Numerical Stability and Log Tricks of the Softmax Function

Numerical Stability and Log Tricks of the Softmax Function

Problem Description:
In practical computation of the Softmax function, directly using the original formula may encounter numerical stability issues, especially when input values are very large or very small. We need to understand the source of numerical instability and master the log tricks to improve computational stability.

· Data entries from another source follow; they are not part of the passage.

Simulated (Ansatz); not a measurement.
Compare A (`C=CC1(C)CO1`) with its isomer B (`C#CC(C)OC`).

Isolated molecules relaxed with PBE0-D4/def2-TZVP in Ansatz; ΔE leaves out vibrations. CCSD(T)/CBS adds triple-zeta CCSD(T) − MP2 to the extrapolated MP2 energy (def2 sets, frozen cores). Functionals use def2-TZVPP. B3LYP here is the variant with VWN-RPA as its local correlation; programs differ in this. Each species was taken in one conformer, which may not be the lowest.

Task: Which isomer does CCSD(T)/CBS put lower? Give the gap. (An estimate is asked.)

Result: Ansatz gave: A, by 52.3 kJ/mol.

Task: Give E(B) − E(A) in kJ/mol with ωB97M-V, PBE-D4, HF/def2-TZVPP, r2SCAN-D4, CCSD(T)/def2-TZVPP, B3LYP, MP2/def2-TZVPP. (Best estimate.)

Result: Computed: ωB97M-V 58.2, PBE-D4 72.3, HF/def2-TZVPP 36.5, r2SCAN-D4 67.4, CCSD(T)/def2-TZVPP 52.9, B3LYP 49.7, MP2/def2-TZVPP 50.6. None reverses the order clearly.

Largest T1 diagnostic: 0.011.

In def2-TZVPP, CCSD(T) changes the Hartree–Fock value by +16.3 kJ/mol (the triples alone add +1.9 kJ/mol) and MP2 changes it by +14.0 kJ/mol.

Analysis of Numerical Instability:

Original Softmax formula: For class j, its probability is P_j = e^{z_j} / Σ_k e^{z_k}
When some z_k is very large (e.g., 1000), e^{z_k} may exceed the representation range of computer floating-point numbers (overflow), resulting in inf
When all z_k are large negative numbers, e^{z_k} may underflow to 0, causing a division-by-zero error (denominator becomes 0)
Even without overflow, division of large numbers can lead to significant numerical errors

Principles of Stability Tricks:

Core idea: The Softmax function has translation invariance, meaning adding or subtracting the same constant from all inputs leaves the output unchanged
Mathematical proof: P_j = e^{z_j}/Σ_k e^{z_k} = e^{z_j-c}/Σ_k e^{z_k-c}, where c is an arbitrary constant
By choosing an appropriate c, we can keep the inputs to the exponential function within a safe numerical range

Specific Implementation Methods:

The most common strategy is to set c = max(z_i), i.e., subtract the maximum value from the input vector
Calculation steps:
a. Find the maximum value in the input vector z: m = max(z_1, z_2, ..., z_K)
b. Shift each element: z'_i = z_i - m
c. Compute the stabilized Softmax: P_j = e^{z'_j} / Σ_k e^{z'_k}
This ensures all inputs to the exponential function are ≤0, with the maximum value of e^{z'_i} being e^0=1, avoiding overflow

Log-Softmax Trick:

When training neural networks, it is often necessary to compute log(Softmax) to avoid numerical underflow
Stable formula for directly computing log(Softmax):
log(P_j) = z_j - m - log(Σ_k e^{z_k - m})
This formula performs exponentiation first, then summation, and finally takes the logarithm, which is more stable than computing Softmax separately and then taking the logarithm

Practical Application Considerations:

In deep learning frameworks, such as PyTorch's nn.LogSoftmax(), the stable version is directly implemented
When both Softmax and log Softmax need to be computed, log Softmax should be calculated first, and then Softmax can be obtained via exponentiation
This trick is also applicable to the calculation of cross-entropy loss and can be combined into a single step for improved efficiency

Through this numerical stability treatment, the Softmax function can be safely computed across various input ranges while maintaining mathematical equivalence.